0 and 1 aren’t probabilities

Alok Singh1 Jan 2023 0:09 UTC

2 points

Eliezer wrote about this awhile ago too.

Now for a “radically elementary” take^[1].

To simplify, only focus on the case of 0. 1 follows by symmetry. (All values here are non-negative, though with clifford algebras we may extend to negative probabilities too without much difficulty.)

Instead of 0,^[2] take an infinitesimal $ε \sim 0$ . Then we have some quantity that’s strictly bigger than 0.

What events are 0 probability?

In the naive setup, these would normally be 0 probability:

Events that are physically possible, but you have no idea how. A lot of the far future falls into this. Also a lot of things beyond your (current) ken.
Events that would normally be given probability exactly 0, like sampling a given point on a unit interval, uniformly at random.
Things you’re “sure” won’t happen.

In this setup, there’s one answer: events that are actually impossible, absurdities, the empty event. Everything else has at least infinitesimal probability. The dart on the interval would have infinitesimal probability, say $ε$ . Now take the event of hitting the number 2. It’s not even in the sample space. So it’s actually impossible and gets probability 0.

What’s the point of this?

What does it get us over what naive numbers may give?

We get a grading.

Example: flipping a coin.

3 outcomes: heads/tails/it lands on its edge. We assign $ε$ to it landing on the edge, because it’s possible but was out of scope for the usual coin flip experiment. I got this example by axiomatically assuming something is impossible (a 3rd outcome for coin flips), realized that actually something is physically possible but have no idea how (the $ε$ term). Say that I then realize that the wind being a certain way makes landing on the edge less likely, but the wind acting that way is itself even more unlikely, say a probability of $ε^{2}$ . Then I can update my overall “lands on edge” probability to $ε - ε^{2}$ , and the other 2 to $\frac{1 - (ε - ε^{2})}{2} \sim \frac{1}{2}$ .

Notice that the infinitesimals are placeholders, more valuable for their exponent and coefficient than anything else. If we’re “sure” about something, we could give it a value $1 - ε$ . Even better than surety is that someone on 4chan told you, which you could guess a value of $1 - ε^{2}$ . The exact value of $ε$ is less important than the grading it induces, a grading that gets a lot of its value from $ε$ being inaccessible to standard numbers by standard operations. Each level of inaccessibility is like a level of confidence.

To get useful results, we rely on spillover. For a formal explanation, see Robert Goldblatt’s Lectures on The Hyperreals.

Overspill/overflow
Underspill/underflow
Principle of permanence.
1. The basic idea of these principles is “as above ⇔ so below”. Say some internal function has all infinitesimals in its range. Then it must have non-infinitesimals too, since the set of all infinitesimals is known to be external, and images of internal functions over internal sets are internal. This is an example of overspill. Infinitesimal behavior has spilled over into the appreciable domain. Similar results hold for all levels, big and small.
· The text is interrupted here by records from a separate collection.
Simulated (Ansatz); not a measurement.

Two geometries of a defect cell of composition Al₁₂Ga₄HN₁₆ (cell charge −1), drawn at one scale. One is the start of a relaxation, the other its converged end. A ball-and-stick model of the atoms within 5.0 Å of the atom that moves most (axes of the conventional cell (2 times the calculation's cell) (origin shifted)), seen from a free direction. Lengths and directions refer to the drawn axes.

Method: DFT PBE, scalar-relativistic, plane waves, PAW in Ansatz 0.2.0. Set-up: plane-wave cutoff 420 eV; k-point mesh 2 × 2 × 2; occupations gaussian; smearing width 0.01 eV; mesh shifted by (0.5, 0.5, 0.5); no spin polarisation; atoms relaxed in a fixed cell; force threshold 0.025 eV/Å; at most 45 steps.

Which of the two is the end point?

Intuition: “Big standard” ~ “hyperfinite”.

Reason: if $n$ is standard, so is $n + 1$ . So there’s no biggest standard number (you know this already). If $H$ is hyperfinite, then so is $H - 1$ . So the right end of the telescope picture, with the dots, identifies $n$ and $H$ .

Similarly for “arbitarily large infinitesimal” ~ “arbitrarily small but standard and nonzero”. See this pic:

By spillover, we can substitute in small BUT STANDARD values wherever a term is supposed to be infinitesimal (or large but standard whenever we see a hyperfinite term) and get a standard answer out. Our whole system of reasoning gracefully degrades into its own finite approximation. Take the coin example. It doesn’t matter that the chance of landing on the edge isn’t infinitesimal but appreciable. If we set $ε := 0.001$ , then the chance of landing on the edge is still $ε - ε^{2} = 0.001 - {0.001}^{2} = 0.000999$ . The chance of heads/tails is $0.4995005$ , which makes sense. For much more in this vein, see this paper.

^
Radically elementary in the sense of the hyperreals. Like a lot of my recent posts, I don’t explain anything about the hyperreals, since it beat being paralyzed topsorting a whole textbook =(.
^
0 is the only number that’s both standard and infinitesimal, and is the smallest infinitesimal. So 0 is still special and shouldn’t be treated lightly by probability. If anything, infinitesimals reveal just how special 0 is. But we can sidestep the issue with this infinite ladder of levels.

What links here?

rpglover64's comment on Contra Common Knowledge by abramdemski (7 Jan 2023 0:16 UTC; 1 point)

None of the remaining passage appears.